However, if I put myself in the shoes of an employer who has 60 seconds to get a first impression of an applicant (or whatever the time per CV is), I think it gives a very.. unstructured impression. Let's go back to the problem this system is trying to solve, from The Developer Story Part 2: We didn't explain that very well:

What problem are we trying to solve?

...

When Stack Overflow Q&A launched, our community took a strong position that on SO, you should be judged on what you know, not who you are. In other words, judge the content, not the contributor. We strongly believe that hiring developers needs more of that attitude. The Developer Story is your story: it gives you a better way to find a job you love based on what you can do, not who you are. Instead of presenting yourself as a bulleted list of action verbs, you'll be able to show off the stuff that actually matters to you, including the technologies you work with and any public artifacts like open source projects or applications you've written.

The design is different from a traditional resume because we're also trying to get employers to think differently about candidates by emphasizing what you've done. We know that it will take some time, so employers will still have the option to see your history in a traditional sorted view, but even in that view we're presenting a more complete picture of your history.

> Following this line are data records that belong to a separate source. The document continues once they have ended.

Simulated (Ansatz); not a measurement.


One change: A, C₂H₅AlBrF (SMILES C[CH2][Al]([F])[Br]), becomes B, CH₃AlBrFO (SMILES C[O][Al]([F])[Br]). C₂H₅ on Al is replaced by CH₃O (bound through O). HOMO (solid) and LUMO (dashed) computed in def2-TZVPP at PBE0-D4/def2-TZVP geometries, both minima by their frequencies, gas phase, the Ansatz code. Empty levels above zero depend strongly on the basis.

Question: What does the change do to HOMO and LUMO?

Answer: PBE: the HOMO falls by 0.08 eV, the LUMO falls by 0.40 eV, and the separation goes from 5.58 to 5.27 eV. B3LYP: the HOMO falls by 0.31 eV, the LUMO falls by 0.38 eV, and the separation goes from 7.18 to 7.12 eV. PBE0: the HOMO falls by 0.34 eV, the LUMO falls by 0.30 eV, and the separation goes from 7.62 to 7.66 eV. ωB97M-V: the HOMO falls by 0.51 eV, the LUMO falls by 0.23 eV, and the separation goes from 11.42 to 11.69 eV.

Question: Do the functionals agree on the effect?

Maybe it's something about how I've approached the developer story, but I think the key point is that a chronological view emphasises time, not relative importance of projects/"what you've done".

Somehow I think that a simple "featured projects" section would work better to address the problem that the developer-story is apparently trying to solve.

The social-network timeline view might be suitable if the aim was to offer a semi social, semi professional network for developers or something like that...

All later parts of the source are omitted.